Let $X\to \mathbf{P}^1$ be a branched cover of the complex projective line, where $X$ is a compact connected Riemann surface. Let $G=\mathrm{Aut}(Y/\mathbf{P}^1)$.
Question 1. Could somebody provide some examples of branched covers $X\to \mathbf{P}^1$ for which $G= (0)$?
One could construct a compact connected Riemann surface without automorphisms to this end.
On
Here is another perspective. The category of compact Riemann surfaces is (anti-)equivalent to the category of finitely generated fields over $\mathbb C$ of transcendence degree $1$, given by $C\mapsto k(C)$, the field of rational functions [Reference: Appendix of Mumford's Red Book].
Now, the data of a cover $C\to\mathbb P^1$ is equivalent to a field extension of a field extension $L/\mathbb C(x)$, and the automorphisms of $C\to\mathbb P^1$ are exactly the automorphisms of $L/\mathbb C(x)$.
For example, let $L/\mathbb C(x)$ be a degree $3$ non-Galois extension, such as $L=\mathbb C(x)[y]/(y^3-xy-1)$. Then, $L/\mathbb C(x)$ has no automorphisms. The corresponding curve $C$ is the elliptic curve $E\colon y^3-xyz-z^3=0$ in projective coordinates $[x:y:z]$.
As you suggest, it is enough to prove the existence of a compact Riemann surface $X$ with only the identity as automorphism .
Indeed, $X$ has a non constant meromorphic function $f$ and by considering it as a ramified covering $f:X\to \mathbb P^1$ we get our example .

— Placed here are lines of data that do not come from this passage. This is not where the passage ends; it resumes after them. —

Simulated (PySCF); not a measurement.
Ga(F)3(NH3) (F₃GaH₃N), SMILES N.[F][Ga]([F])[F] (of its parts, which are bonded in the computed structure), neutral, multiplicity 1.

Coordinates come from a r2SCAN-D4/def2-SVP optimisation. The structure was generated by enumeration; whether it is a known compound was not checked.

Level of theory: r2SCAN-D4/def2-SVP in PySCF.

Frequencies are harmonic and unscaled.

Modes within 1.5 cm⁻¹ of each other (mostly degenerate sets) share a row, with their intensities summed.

Actually examples are plenty: a generic compact Riemann surface of genus $g\geq 3$ has no automorphism besides the identity . This is a theorem proved by by Baily in 1961.
You can get a feel for that theorem by going to this MathOverflow question, to which Torsten Ekedahl (whom we sadly lost little ago) gave a great answer.